“Sound experience is subjective,” said Iron Maiden’s concert organizer Live Nation.
Over 50,000 rock fans packed into the Friends Arena this summer to hear the British icons play their greatest hits but many were left disappointed after shelling out for a ticket.
“It’s the worst sound I’ve heard in 40 years. I felt that I had been completely duped out of all my money,” concert goer Per Svedenbring told Sveriges Television (SVT).
“I would rather have sat at home and watched the concert on television.”
Disgruntled fans set up a Facebook group and filed a claim to the the National Board for Consumer Disputes (Allmänna reklamationsnämnden) in order to get a refund.
Live Nation followed up the complaints and conducted an internal investigation with concert staff who worked on the gig. They concluded that the sound quality was up to scratch but did express regret that some concert goers did not enjoy the show.
“Sound experience during a concert is subjective judgement where the artist’s artistic freedom may play a decisive role,” it wrote, according to Sveriges Radio (SR) P4.
“Should a refund be considered for the concert goers who are displeased with the sound but not for those sitting beside them who are content with the sound?”
Culture critic Mattias Kling of Aftonbladet was scathing about the quality of the sound in his post gig review.

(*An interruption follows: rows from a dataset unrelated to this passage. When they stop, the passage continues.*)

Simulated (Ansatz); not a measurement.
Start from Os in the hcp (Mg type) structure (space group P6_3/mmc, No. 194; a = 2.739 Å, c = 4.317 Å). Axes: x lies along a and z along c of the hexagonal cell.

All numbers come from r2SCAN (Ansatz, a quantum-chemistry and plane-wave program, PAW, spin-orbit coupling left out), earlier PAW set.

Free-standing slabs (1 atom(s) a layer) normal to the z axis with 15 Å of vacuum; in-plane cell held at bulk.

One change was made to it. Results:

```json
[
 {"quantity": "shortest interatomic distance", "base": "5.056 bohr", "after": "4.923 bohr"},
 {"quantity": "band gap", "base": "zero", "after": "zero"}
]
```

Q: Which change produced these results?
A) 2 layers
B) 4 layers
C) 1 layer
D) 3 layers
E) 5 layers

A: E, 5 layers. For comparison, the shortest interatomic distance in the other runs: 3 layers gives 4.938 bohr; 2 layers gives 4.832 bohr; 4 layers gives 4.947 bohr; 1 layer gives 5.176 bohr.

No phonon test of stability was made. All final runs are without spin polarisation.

“The sound at Friends Arena was deplorable. Really awful in a way that just seemed to get worse the longer the concert went on.”
Update: The National Board for Consumer Disputes (Allmänna reklamationsnämnden) will not be examining further the sound issues at the Iron Maiden concert. In a statement on their website they said they don’t have the necessary facilities to conduct interviews with witnesses and experts.